In an effort to curb the growing popularity of crypto, in February the CBN ordered local banking institutions to stop dealing in cryptocurrencies and stop facilitating payments for crypto exchanges. Four months later, plans were announced to introduce the eNaira.
Among the CBN’s goals is to digitise payments and increase financial inclusion, and a CBDC can offer citizens greater access to financial services for the underbanked or unbanked.
“As Nigeria is still considered one of the most ‘unbanked’ countries in the world, decentralized identity systems and CBDCs will provide the population with a way to prove their identity and get access to banking services directly from their smartphone,” Ben Constanty, co-founder of Smartlink, told CoinDesk. “It also means that every transaction will go through that system in order to buy and sell things.”
Those sending remittances also stand to benefit. Given foreign exchange restrictions and high transaction fees linked to sending money in and out of the country, Nigerians have previously been using Bitcoin as a faster and cheaper alternative to make domestic and international transactions.
Using the blockchain ledger, the eNaira will be able to eliminate the need for third parties and contribute to efficient and low-cost transactions, as consumers gain access to low-risk and reliable payment options.
Additionally, enhanced oversight of funds and payments provides a level of transparency that can serve to strengthen public confidence and allow financial authorities to tackle economic crime and fraud.
However, critics of CBDCs fear they will allow central banks to accrue greater control, serving as a tool for regulators to monitor private citizens’ financial footprints.
“As central banks globally jump on the digital currencies wagon, the space is likely to witness more regulations, limitations and even censorship, as these will be controlled networks,” says Constanty.

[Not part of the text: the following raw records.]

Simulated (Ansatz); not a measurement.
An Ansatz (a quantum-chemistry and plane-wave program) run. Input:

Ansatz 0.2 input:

The Nigerian banking sector is also likely to face a new challenge when dealing with digital assets. With the CBN offering a virtual wallet where everyone can store their money, does it make the need for banking intermediaries redundant?
Apart from Nigeria, the Bank of Ghana announced in June the pursuit of its own sovereign digital currency called the e-Cedi, while South Africa’s reserve bank launched a retail CBDC feasibility study in May.